Author: Hannah Kent
Hannah Kent has written a fictionalised account of a true historical figure in northern Iceland in the 19th Century. She has painstakingly researched the people, the place and the events to take a true framework and build it into a gripping story which humanises a murderess.
Set in Iceland and taking great pains to ensure the language and the accents are as true to history as possible with notes in the beginning about the naming system in Iceland and pronunciation I admit I became a little concerned. Burial Rites is not a novel that has been translated into English, it is written by Adelaide’s own Hannah Kent, and the writing is fluent; not to mention gripping.
From page one we know that Agnes has been tried and sentenced for murder and will face the death penalty, eventually. Until that time she will be held in the custody of families, we don’t hear much about the place she begins her incarceration but after a while she is moved to Kornsa, where she will be held until the day arrives.
Understandably, the family at Kornsa are not thrilled with the idea of having a murderess in their custody for an indeterminate amount of time, civic duty or not. They are offered much needed compensation and the prisoner is theirs to work as they see fit, as long as she remains working with a reverend on her spiritual journey to God before her final moments.
Burial Rites is about so much more than the final months/years of Agnes’ life in custody. It is about Icelandic life; the weather, the poverty, the work and the conditions. It is about learning to look beyond the surface of things. Agnes is not the cold blooded murderess she’s made out to be and time shows her true character.The way this unravels is gripping, and it kept me guessing. There were many occasions that I found myself wanting just one more chapter to see if I could get the answers to my questions.
Superstitions abound and much store is set by dreams, add this to the time, the climate and the storytelling (okay so even then it was gossip) of the neighbours and a talented author weaving each of these threads seamlessly into Burial Rites and you are left with a haunting tale sure to remain with you long after the book is closed.
My heart broke at times to think of the situation these characters found themselves in, what parents wants to think of a criminal in such close proximity to their children, even now. How much worse must it have been in a time so rife with superstition where it would have been believed that Agnes’ perceived godlessness would have rubbed off on those around her.
Many of the letters interspersed throughout the book are translated from original trial records, most of the characters truly existed and the events actually occurred. Years of research have offered Kent a solid framework on which to build a fictionalised yet likely scenario for the way life played out for Agnes.
I found myself drawn to many of the characters and empathising with their plights. They may not always agree with the hands they’ve been dealt but for the most part they just slog on through and make the best of it – because really, what else can you do.

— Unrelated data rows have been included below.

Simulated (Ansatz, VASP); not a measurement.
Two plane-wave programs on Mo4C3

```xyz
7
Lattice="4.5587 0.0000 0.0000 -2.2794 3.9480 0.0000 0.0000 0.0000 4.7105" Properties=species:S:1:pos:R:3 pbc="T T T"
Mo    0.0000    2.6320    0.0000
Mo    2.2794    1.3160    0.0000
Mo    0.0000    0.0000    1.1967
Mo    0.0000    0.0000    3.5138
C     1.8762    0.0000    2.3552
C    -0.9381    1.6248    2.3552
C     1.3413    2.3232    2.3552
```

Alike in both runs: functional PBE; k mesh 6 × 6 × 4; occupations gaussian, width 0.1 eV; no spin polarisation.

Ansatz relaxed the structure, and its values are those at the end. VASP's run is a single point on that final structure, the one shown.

Agnes, I just loved Agnes, my heart broke for her. You could see early on that she had been deeply in love and it seemed to be much too big a leap from the depth of her love to charged with murder, I was desperate to find out what happened. The suspense is drawn out beautifully so that you aren’t sure if you will ever know what actually happened on the night of the murders.
For a debut novel Hannah Kent has certainly got some talent and I can’t wait to see what comes next. This is breath-taking and heart breaking and a brilliant start to Kent’s career.